Down in Mississippi, seminar week HS 2016
ETH Zürich D-ARCH, Joint Seminar Week, 22-29 October 2016
Prof. Dr. Alexander Lehnerer and Prof. Dr. Philip Ursprung
“One who knows the Mississippi… will promptly aver — not aloud, but to himself — that ten thousand River Commissions, with the mines of the world at their back cannot tame that lawless stream, cannot curb it or confine it, cannot say to it, Go here, or Go there, and make it obey; cannot save a shore which it has sentenced; cannot bar its path with an obstruction which it will not tear down, dance over, and laugh at.”—Mark Twain
The Mississippi cuts the United States in half. It marks the land, its economy and history like few other natural phenomena, yet it is difficult to represent. We can follow its contours on the map, we can imagine its atmosphere due to the writings of Mark Twain and films such as Jim Jarmusch’s Down by Law. But it also belongs to the repressed areas of the Collective Imagination, since it has seen some of the darkest and most violent chapters of American history, namely the battles of the civil war, racial segregation, poverty and natural disasters. How can we depict this phenomenon? What is the role of the narrative in order to structure and represent what we perceive? How can the eyes and words of a group of architecture students and their teachers cope with the complexity of the subject matter?
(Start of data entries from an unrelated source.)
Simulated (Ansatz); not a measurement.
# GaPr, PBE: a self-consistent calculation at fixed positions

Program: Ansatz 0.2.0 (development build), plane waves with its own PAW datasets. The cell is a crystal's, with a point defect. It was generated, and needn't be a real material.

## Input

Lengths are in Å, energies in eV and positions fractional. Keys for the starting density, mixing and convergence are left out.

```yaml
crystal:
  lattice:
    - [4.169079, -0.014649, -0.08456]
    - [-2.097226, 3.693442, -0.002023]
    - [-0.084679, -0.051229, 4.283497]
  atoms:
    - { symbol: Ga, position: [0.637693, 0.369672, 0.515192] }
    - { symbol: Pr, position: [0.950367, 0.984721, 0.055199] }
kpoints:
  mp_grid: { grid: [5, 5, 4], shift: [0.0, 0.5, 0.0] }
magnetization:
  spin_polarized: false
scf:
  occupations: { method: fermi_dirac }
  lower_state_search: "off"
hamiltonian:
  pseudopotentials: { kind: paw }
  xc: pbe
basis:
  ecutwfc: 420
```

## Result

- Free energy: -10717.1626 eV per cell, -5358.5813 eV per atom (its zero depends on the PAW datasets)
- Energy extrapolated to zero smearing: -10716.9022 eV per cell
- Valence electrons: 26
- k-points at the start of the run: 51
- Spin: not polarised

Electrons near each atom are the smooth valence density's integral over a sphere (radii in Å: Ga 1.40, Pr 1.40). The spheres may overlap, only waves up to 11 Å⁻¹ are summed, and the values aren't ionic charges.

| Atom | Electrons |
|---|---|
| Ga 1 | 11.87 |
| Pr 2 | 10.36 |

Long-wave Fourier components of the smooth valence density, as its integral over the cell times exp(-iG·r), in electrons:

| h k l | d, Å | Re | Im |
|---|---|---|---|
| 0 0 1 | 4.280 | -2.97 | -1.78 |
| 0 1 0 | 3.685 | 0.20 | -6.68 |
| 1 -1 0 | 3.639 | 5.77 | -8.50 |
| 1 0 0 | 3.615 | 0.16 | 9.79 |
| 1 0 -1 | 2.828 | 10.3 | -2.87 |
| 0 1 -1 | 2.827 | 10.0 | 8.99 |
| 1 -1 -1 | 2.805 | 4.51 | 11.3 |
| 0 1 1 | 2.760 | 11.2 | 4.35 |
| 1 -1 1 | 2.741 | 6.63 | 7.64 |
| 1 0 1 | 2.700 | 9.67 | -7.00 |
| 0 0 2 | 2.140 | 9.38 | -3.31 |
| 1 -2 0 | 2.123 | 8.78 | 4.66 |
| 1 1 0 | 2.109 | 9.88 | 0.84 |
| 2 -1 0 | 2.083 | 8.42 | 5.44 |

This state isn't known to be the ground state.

Our seminar week consists of a series of encounters with the Mississippi. In the week before the presidential elections, we will follow the river from Memphis to New Orleans as closely as possible, walking, talking, canoeing, fishing, camping, and writing. We will listen to music and to reverends, learn about infrastructure and pollution, meet with activists and scholars. Every morning, Finn Canonica, editor-in-chief of Das Magazin, will give a lesson about writing. The students will learn about narration and reporting methods, take notes during the day and discuss them in the evenings. The results will be published in Das Magazin.